Monday, October 31, 2011

The Way of the Waygook

Before I plunge into this first attempt at a serious post, please be informed that for all expats living in larger cities, this might not apply to you. So if you are currently living, or are moving to, a massive city teeming with foreigners then this probably isn't the way it is for you.

The first month in Korea I was utterly alone. When I visited a church my third week here, I was so used to speaking English to my students that I forgot articles such as "the" and I talked with my hands way more than necessary. I became desperate to find some other foreigners to hang out and talk with. Then just as my first month anniversary with Korea was around the corner, I met foreigners. The sun shone a bit brighter and there was a spring in my step. Three waygook girls walked down the streets of Naju saying "this is the best day ever," and "I love Korea!" 

See, when living in any foreign country, regardless of language barrier (although having one makes this even more so) having someone who understands your situation makes everything better. We might not have been friends on the other side of the world, but here we are brethren, kindred spirits tied together by many things. There is so much beauty in expat communities. It is beautiful, to show up at a bar or grocery store, see a foreigner, exchange numbers, and be at ease with a fellow English speaker. The expat community is small in my area and the Christian expat community is even smaller, so we search each other out; going to churches we don't know how to get to, ride buses unsure of their destination, all for the purpose of finding others like ourselves. We all came here with a similar purpose: to live a little freer, a little more scared perhaps, but we live a life that is different from everyone else we know, so when we see that little spark of recognition in a fellow traveler, we cling to it. Most of us can recognize the asshole who came to Korea to shirk responsiblity and drink/sex their way across the country so as to make a bad name for the rest of us. They're quite obvious let me assure you.

Finding a friend here is indeed finding someone very similar to yourself. We have sold our cars, houses, given away pets, said good-bye to every family member and friend to set out in search of adventure and what not. We can bemoan the fact that we miss our cats, are really craving a frosty from Wendy's, and when homesickness sets in we can have a cry together. (I am aware that this seems to be leaning more towards the female expat community and I apologize, but it's about to get worse.) This week, I was at a bar with some new made friends who are all female and single. For the first time in years, I was with women who made a toast to singleness and actually meant it. Now I'm sure as the months pass we will begin to curse the waygook men because they're all dating Korean women. And while we toss around certain derogatory names for men and wear scowling faces we will secretly forgive them because Korean women are so beautiful.

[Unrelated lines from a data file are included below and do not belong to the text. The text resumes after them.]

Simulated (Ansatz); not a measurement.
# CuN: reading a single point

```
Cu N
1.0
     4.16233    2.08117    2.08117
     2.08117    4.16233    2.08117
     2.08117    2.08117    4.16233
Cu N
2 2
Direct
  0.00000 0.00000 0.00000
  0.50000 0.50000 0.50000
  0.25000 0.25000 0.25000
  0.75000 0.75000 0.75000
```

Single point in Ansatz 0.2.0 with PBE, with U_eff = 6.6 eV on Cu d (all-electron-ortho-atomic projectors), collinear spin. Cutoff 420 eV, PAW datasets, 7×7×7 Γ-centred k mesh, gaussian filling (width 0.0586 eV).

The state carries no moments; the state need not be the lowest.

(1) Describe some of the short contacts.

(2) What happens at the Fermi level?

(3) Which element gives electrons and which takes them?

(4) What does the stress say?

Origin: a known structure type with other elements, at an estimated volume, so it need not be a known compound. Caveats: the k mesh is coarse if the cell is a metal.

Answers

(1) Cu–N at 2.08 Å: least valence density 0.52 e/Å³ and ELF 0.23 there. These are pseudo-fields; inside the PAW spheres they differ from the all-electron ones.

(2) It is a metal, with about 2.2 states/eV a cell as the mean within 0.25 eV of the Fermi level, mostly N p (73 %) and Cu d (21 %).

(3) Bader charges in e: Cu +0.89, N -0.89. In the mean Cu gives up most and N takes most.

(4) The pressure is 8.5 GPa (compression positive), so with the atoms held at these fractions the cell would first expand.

So here we are, expats coming together and greeting each other even though we are strangers. We live a life none of our friends back home can fully understand or grasp. We drink alone sometimes, and eat alone even more often. We leave behind our shy and introverted ways to seek out strangers who can become friends. There is something beautiful in this community of strangers that when I really look at, aren't strangers at all. This is simply the way of the waygook.


Monday, October 24, 2011

LG Family Day Festival

Korea is the land of festivals. They have a festival for everything, but I'm a big lover of festivals so I say right on. For example, in Gwangju they had the famous Kimchi festival two weeks ago, and this weekend is the Naju pear festival. We here in Naju love our pears...

I'm not really sure how normal companies work here in Korea, but at LG Chem in Naju, we have a Family Day Festival. To be perfectly honest, I'm not sure if it's some wanderlust still left in my eyes, or everything is still new and I'm on that "I live in KOREA" high, but the LGFD Festival made me fall in love with Korea oh so much more.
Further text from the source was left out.